Japan Geoscience Union Meeting 2016

Presentation information

International Session (Oral)

Symbol H (Human Geosciences) » H-CG Complex & General

[H-CG11] DELTAS: multidisciplinary analyses of complex systems

Thu. May 26, 2016 9:00 AM - 10:30 AM 102 (1F)

Convener:*Yoshiki Saito(Geological Survey of Japan, National Institute of Advanced Industrial Science and Technology), Irina Overeem, Paola Passalacqua(University of Texas at Austin), Fabrice Renaud(United Nations University), KanHsi Hsiung(Japan Agency for Marine-Earth Science and Technology), Chair:Yoshiki Saito(Geological Survey of Japan, National Institute of Advanced Industrial Science and Technology), Irina Overeem, Paola Passalacqua(University of Texas at Austin), KanHsi Hsiung(Japan Agency for Marine-Earth Science and Technology)

10:00 AM - 10:15 AM

[HCG11-05] Food and nutrition security trends, determinants and challenges in tropical mega deltas

★Invited papers

*Arnout VanSoesbergen1, Kristine Nilsen2, Neil Burgess1, Zoe Matthews2, Marieke Sassen1, Sylvia Szabo2 (1.UNEP World Conservation Monitoring Centre, 2.University of Southampton)
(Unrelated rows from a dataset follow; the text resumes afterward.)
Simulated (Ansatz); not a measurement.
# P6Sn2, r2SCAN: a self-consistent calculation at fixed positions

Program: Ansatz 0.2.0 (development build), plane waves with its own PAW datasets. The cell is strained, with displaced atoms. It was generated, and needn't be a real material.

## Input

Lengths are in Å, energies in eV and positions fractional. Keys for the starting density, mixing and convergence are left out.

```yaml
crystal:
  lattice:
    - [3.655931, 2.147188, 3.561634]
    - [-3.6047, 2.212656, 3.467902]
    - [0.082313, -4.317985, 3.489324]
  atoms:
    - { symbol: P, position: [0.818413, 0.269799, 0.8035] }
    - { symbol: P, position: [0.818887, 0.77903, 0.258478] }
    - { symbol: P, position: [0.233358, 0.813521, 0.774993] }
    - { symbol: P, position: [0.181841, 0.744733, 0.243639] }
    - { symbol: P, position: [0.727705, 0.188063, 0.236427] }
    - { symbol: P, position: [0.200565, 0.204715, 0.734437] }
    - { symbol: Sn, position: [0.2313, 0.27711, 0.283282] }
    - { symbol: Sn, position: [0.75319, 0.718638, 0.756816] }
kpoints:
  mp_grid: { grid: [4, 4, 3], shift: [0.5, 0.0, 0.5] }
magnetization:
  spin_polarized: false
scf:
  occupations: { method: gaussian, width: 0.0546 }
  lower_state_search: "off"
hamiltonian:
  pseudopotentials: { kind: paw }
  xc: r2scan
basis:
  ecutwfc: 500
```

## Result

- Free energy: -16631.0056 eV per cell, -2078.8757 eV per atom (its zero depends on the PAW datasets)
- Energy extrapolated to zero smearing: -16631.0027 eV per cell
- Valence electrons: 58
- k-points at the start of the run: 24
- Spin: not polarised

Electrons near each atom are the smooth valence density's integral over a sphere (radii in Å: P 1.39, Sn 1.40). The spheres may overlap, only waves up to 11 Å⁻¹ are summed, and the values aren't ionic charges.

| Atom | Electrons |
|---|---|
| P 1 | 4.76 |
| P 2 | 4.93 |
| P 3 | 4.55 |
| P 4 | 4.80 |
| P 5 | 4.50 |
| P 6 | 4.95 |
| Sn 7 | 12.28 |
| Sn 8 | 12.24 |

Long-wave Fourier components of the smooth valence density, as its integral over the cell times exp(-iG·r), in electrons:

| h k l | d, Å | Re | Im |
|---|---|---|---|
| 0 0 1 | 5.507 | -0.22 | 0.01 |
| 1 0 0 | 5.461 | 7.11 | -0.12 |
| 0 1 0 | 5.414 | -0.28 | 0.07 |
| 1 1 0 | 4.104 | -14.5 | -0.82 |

Keywords:Delta's, Food security, Environmental change, Nutrition, Climate Change

It is estimated that more than 20% of the global population remains food insecure (FAO, et al 2015, Wheeler and von Braun, 2013). Due to a rise in consumption and rapidly increasing population, food demand may increase by at least 70% by 2050 (Royal Society, 2009). The challenge of meeting this increased demand is exacerbated by demographic changes, political instabilities, and environmental change, including the impacts of climate change (Poppy, 2014). These challenges are particularly pertinent to the densely populated tropical mega deltas of the global south, dubbed the ‘rice bowls’ of the world.
In the last 20 years many developing countries have made considerable progress towards improving food security and nutrition. However, progress across countries and dimensions of food security have been uneven (FAO, 2014). For example, in countries home to major tropical deltas such as Bangladesh and Cambodia, about a third of children are still classified as undernourished (IFPRI, 2015). While challenges to food security in the context of environmental and climate changes have been studied widely, limited evidence exists for their implications for food and nutrition security in tropical deltaic regions. Delta areas are particularly vulnerable to food insecurity and malnutrition due the specific environmental, climatic and human development factors affecting agricultural production and fisheries. These include coastal flooding and storm surges, deforestation, changes to river flow patterns and water tables, increased soil salinity and water quality degradation. Due to the large number of people living in Deltaic regions and their importance in regional food production, there is a pressing need for a better understanding on how environmental factors affect food security and malnutrition.
This study explores the potential impacts and challenges posed by environmental and climate change on food and nutrition security in three tropical mega-deltas: the Amazon, the Ganges-Brahmaputra and the Mekong delta. Socio-economic, agricultural production, environmental, nutritional, health related and demographic datasets for each region for the period 2000-2015 will be used and analysed to assess the impacts of contextual environmental variables on food security and nutrition. This includes an assessment of how these relationships vary in strength of association between the 3 deltas.. In addition, existing socio-economic- and climate change scenarios and modelling results are used to assess potential changes in food and nutrition security under plausible future pathways of development and impact. Results are framed in the context of relevant targets of the proposed Sustainable Development Goals and describe the challenges for food security and policy implications for each mega-delta.